We have the usual commutation relations for creation/annihilation operators in QFT, $$\left[\hat a(\vec p),\hat a(\vec q)\right]=\left[\hat a(\vec p)^\dagger,\hat a(\vec q)^\dagger\right]=0\tag{1}$$ $$\left[\hat a(\vec p),\hat a(\vec q)^\dagger\right]=(2\pi)^3 2E(\vec p)\delta^{(3)}\left(\vec p- \vec q\right)\tag{2}$$
I'm trying to understand the last two equalities of the following proof:
$$\left[\hat a(\vec p)^\dagger\hat a(\vec p), \hat a(\vec q)^\dagger\hat a(\vec q)\right]$$
$$=\hat a(\vec p)^\dagger\left[\hat a(\vec p),\hat a(\vec q)^\dagger\hat a(\vec q)\right]+\left[\hat a(\vec p)^\dagger,\hat a(\vec q)^\dagger\hat a(\vec q)\right]\hat a(\vec p)$$
$$=\hat a(\vec p)^\dagger\Big(\hat a(\vec q)^\dagger\left[\hat a(\vec p),\hat a(\vec q)\right]+\left[\hat a(\vec p),\hat a(\vec q)^\dagger\right]\hat a(\vec q)\Big)$$
$$+\Big(\hat a(\vec q)^\dagger\left[\hat a(\vec p)^\dagger,\hat a(\vec q)\right]+\left[\hat a(\vec p)^\dagger,\hat a(\vec q)^\dagger\right]\hat a(\vec q)\Big)\hat a(\vec p)$$
$$=\hat a(\vec p)^\dagger\left[\hat a(\vec p), \hat a(\vec q)^\dagger\right]\hat a(\vec q)-\hat a(\vec q)^\dagger\left[\hat a(\vec q), \hat a(\vec p)^\dagger\right]\hat a(\vec p)$$
$$\color{red}{=}(2 \pi)^32E(\vec p)\delta^{(3)}\left(\vec p- \vec q\right)\Big(\hat a(\vec p)^\dagger \hat a(\vec q)-\hat a(\vec q)^\dagger \hat a(\vec p)\Big)\color{red}{=}0$$
Taking these equalities (highlighted red) one in turn, starting with the first,
$$\hat a(\vec p)^\dagger\left[\hat a(\vec p), \hat a(\vec q)^\dagger\right]\hat a(\vec q)-\hat a(\vec q)^\dagger\left[\hat a(\vec q), \hat a(\vec p)^\dagger\right]\hat a(\vec p)$$ $$=(2 \pi)^32E(\vec p)\delta^{(3)}\left(\vec p- \vec q\right)\Big(\hat a(\vec p)^\dagger \hat a(\vec q)-\hat a(\vec q)^\dagger \hat a(\vec p)\Big)\tag{3}$$
Taking eqn. $(2)$, $$\left[\hat a(\vec p),\hat a(\vec q)^\dagger\right]=(2\pi)^3 2E(\vec p)\delta^{(3)}\left(\vec p- \vec q\right)$$ and switching the momenta labels, $\vec p \to \vec q$ and $\vec q \to \vec p$ should result in a similar equation to $(2)$, namely, $$\left[\hat a(\vec q),\hat a(\vec p)^\dagger\right]=(2\pi)^3 2E(\vec q)\delta^{(3)}\left(\vec q- \vec p\right)\tag{4}$$
Okay, so the $\delta$ 'function' is even, so $\delta^{(3)}\left(\vec p- \vec q\right)=\delta^{(3)}\left(\vec q- \vec p\right)$.

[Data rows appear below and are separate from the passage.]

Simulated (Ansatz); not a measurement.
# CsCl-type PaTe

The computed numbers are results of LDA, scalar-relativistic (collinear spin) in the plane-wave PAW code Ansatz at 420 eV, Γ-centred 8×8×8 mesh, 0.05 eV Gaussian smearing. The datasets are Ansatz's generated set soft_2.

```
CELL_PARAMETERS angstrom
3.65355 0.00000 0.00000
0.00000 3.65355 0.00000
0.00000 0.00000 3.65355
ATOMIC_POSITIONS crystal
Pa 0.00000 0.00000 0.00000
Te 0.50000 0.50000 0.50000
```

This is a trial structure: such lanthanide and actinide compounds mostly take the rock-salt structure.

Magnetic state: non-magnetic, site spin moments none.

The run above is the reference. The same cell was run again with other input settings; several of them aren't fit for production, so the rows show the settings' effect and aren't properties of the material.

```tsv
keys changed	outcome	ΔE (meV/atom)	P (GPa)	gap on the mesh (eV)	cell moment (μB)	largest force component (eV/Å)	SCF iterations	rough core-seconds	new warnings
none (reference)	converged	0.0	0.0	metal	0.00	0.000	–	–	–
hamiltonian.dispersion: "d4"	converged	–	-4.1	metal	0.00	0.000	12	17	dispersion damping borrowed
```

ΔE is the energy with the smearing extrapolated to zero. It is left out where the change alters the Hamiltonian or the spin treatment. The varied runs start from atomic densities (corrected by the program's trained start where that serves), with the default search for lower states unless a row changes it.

But eqn. $(3)$ can only be true if $(2)$ and $(4)$ are equal, and this can only happen if $E(\vec p)=E(\vec q)$. But why should this be the case?
For the final equality, $$(2 \pi)^32E(\vec p)\delta^{(3)}\left(\vec p- \vec q\right)\Big(\hat a(\vec p)^\dagger \hat a(\vec q)-\hat a(\vec q)^\dagger \hat a(\vec p)\Big)=0\tag{5}$$
I fail to see how eqn. $(5)$ holds as to invoke the 'sifting/sampling property' of the $\delta$ function one would need to be integrate over $\vec q$ (or $\vec p$) so that the term in parentheses is zero, or $$\hat a(\vec p)^\dagger \hat a(\vec q)=\hat a(\vec q)^\dagger \hat a(\vec p)$$ when $\vec p = \vec q$.
But no such integration is being performed, so why is eqn. $(5)$ equal to zero?